Both women came into this fight as World Champions, and both showed world championship spirit in their performances, with Jonas taking victory by unanimous decision (100-90, 98-92, 97-93) over 10 hard-fought rounds.

Jonas landed big shots from the first round and had her opponent hurt at multiple points across the fight, but Dicaire fired back and didn’t stop coming forward all fight, giving the unified champion a lot to deal with.

Dicaire showed no sign of slowing down in the final rounds of the fight, and pushed Jonas back up against the ropes and fired off ferocious hooks to the body.

Jonas was forced to use all of her skill and boxing ability to handle the torrent of offense coming towards her in the second half of the fight. That skill and the rounds she claimed in the early portion of the fight was enough to secure the victory for Jonas on the judges’ scorecards.

Jonas, the first woman to fight for Team GB at the Olympics, failed to claim a World Championship on the first two attempts of career, but has shown stunning heart and determination to win three over the last 9 months, and has now established herself as the best fighter in the world at a weight class 24 lbs heavier than where she first fought for a world title.

“As a boxer you’re never fully happy with your performance, it’s why you keep developing, go back to camp and are getting better. But I won, she was No 1 in the division and I’ve firmly established myself as a super-welterweight champion,” she said afterwards.

Full Undercard Results

Dalton Smith def. Kaisee Benjamin – UD (115-114, 117-112, 116-113)
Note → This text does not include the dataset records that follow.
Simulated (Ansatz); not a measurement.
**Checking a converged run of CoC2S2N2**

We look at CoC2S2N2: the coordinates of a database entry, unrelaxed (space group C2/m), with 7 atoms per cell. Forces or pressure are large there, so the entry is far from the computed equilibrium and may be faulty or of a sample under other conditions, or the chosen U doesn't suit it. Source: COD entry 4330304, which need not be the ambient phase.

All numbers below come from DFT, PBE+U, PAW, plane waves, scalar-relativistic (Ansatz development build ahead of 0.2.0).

British super-lightweight champion Dalton Smith retained his title in an even, well-matched fight that went the full 12 rounds. Kaisee Benjamin gave Smith a hard 36 minutes, being evasive and awkward from the first to the last bell, and finding moments to land on Dalton Smith with powerful shots. But Smith just did more, using aggression and speed to nick enough rounds to take victory.

The fight was a 12-round chess match between two massively talented fighters who could both be in big fights in the future. Both men neutralised a lot of their opponents offense, refusing to allow themselves to be hit with combinations.

Smith’s workrate was slightly higher across the 12 technical, highly-competitive rounds, but the elusive Benjamin’s head movement and occasional switches to southpaw allowing him to avoid taking significant damage.

This was an enthralling fight for educated boxing fans and both fighters staked valid claims to be competitors at the highest level.

Frazer Clarke def. Kamil Sokolowski – PTS (60-54)

Olympic Bronze medalist Frazer Clarke gained six educational rounds against the benchmark for heavyweight prospects in Kamil Sokolowski, who had to use every trick in the book to survive the heavy-handed man from Burton.

Clarke cycled through the gears well, picking up the pace in the second half of the fight and finding the target with his shots more often.

Clarke wove uppercuts into his offense effectively and managed to work around Sokolowski’s tight guard and tendency to tie up his opponent in the clinch, switching his offense to the body when the opportunity arose. Caught by very few punches during the fight, he deservedly won every single round on the referee’s scorecard.

This was a vital experience for one of the most exciting and charismatic heavyweight prospects in the UK in Frazer Clarke, who looks set to follow in the footsteps of similar Team GB Olympic Super-Heavyweight medalists Joe Joyce and Anthony Joshua, and reach the very top of boxing’s blue riband division.

Tyler Denny def. Bradley Rea – UD (95-94, 95-94, 97-92)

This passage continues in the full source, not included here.